Memo to Obama: How to build a bold management agenda

In his second term, the president should continue improving the management of government resources, including IT, by adhering to three basic principles, writes Julie Anderson.

Julie Anderson

In an era of divided government, one thing everyone can agree on is that the government should operate more effectively and efficiently. President Barack Obama has an opportunity to build on his first-term successes and continue improving the management of government resources, of which IT is a significant portion.

In his first four years as president, Obama made progress in streamlining government operations and improving

performance through the multipronged Accountable Government Initiative, which benefits taxpayers and government employees. In particular, the Obama administration made great strides in moving IT applications to cloud-based technologies, consolidating duplicative programs, and reviewing federal contracts to identify fraud, waste and overpayments. Although those activities have saved money, the practices might not continue beyond the next four years without further action.

As administration officials continue honing their management of government and IT investment agendas for the next four years, they would benefit from refining various initiatives and activities to delineate a coordinated, strategic approach to institutionalize lasting change.

 More specifically, administration leaders should consider the following three principles to guide their decisions about management priorities, policies and resource allocation.

1. Prepare the government to transition to a new operating model. An integrated model that reflects the interdependent management functions of strategy, budget, finance, IT, acquisition and human capital will enable higher performance of the mission-oriented work of a department. The strategic management process should consist of five repeatable steps: develop a strategy, formulate a budget, plan and execute activities, measure results, and apply data to making decisions about future activities.

2. Define the government’s fundamental decision rules and risk profiles before introducing the latest technology. For example, how does the risk profile for data use at the Interior Department differ from that of the Education Department? An agency should turn to implementing tactical changes, such as connecting employees’ mobile devices to agency networks, only after it determines what is and is not acceptable to its core mission.

The benefits of investing in enhanced operations for government organizations far outweigh the time and effort required of all stakeholders.

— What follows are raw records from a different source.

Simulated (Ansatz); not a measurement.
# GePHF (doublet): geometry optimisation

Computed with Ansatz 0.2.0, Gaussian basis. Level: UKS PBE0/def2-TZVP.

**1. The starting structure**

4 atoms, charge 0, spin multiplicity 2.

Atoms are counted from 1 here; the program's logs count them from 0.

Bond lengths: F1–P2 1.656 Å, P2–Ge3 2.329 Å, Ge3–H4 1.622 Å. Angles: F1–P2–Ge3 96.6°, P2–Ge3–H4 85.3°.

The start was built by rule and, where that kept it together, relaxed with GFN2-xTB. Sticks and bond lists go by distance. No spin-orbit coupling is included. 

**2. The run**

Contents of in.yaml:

3. Improve performance management by measuring outcomes and reducing reporting requirements. It is common for organizations to fall into the trap of measuring the amount of effort put into specific activities, which means they are measuring outputs rather than true outcomes. The Office of Management and Budget and other agencies have made some progress in reorienting performance management to be outcome-oriented. But more work remains to be done.

In addition, reducing the overall number of measures collected and reported will help focus limited resources on the activities of highest value. In other words, if everything is a priority, nothing is a priority. OMB’s High Priority Performance Goals have helped agencies identify a top tier of measurements to focus on, but ongoing efforts should also include removing unused or unnecessary measures.

Measuring and reporting the highest-priority, most meaningful outcomes will produce data that can be used to inform decision-making at senior levels of government, which will ultimately improve performance.

Building on those three principles will require leadership, innovative ideas, significant energy and the willingness to take calculated risks in a relatively risk-averse political system. But the benefits of investing in enhanced operations for government organizations far outweigh the time and effort required of all stakeholders. Only when strategic frameworks and repeatable processes are implemented and institutionalized will management improvements be sustained far beyond the 44th president’s tenure.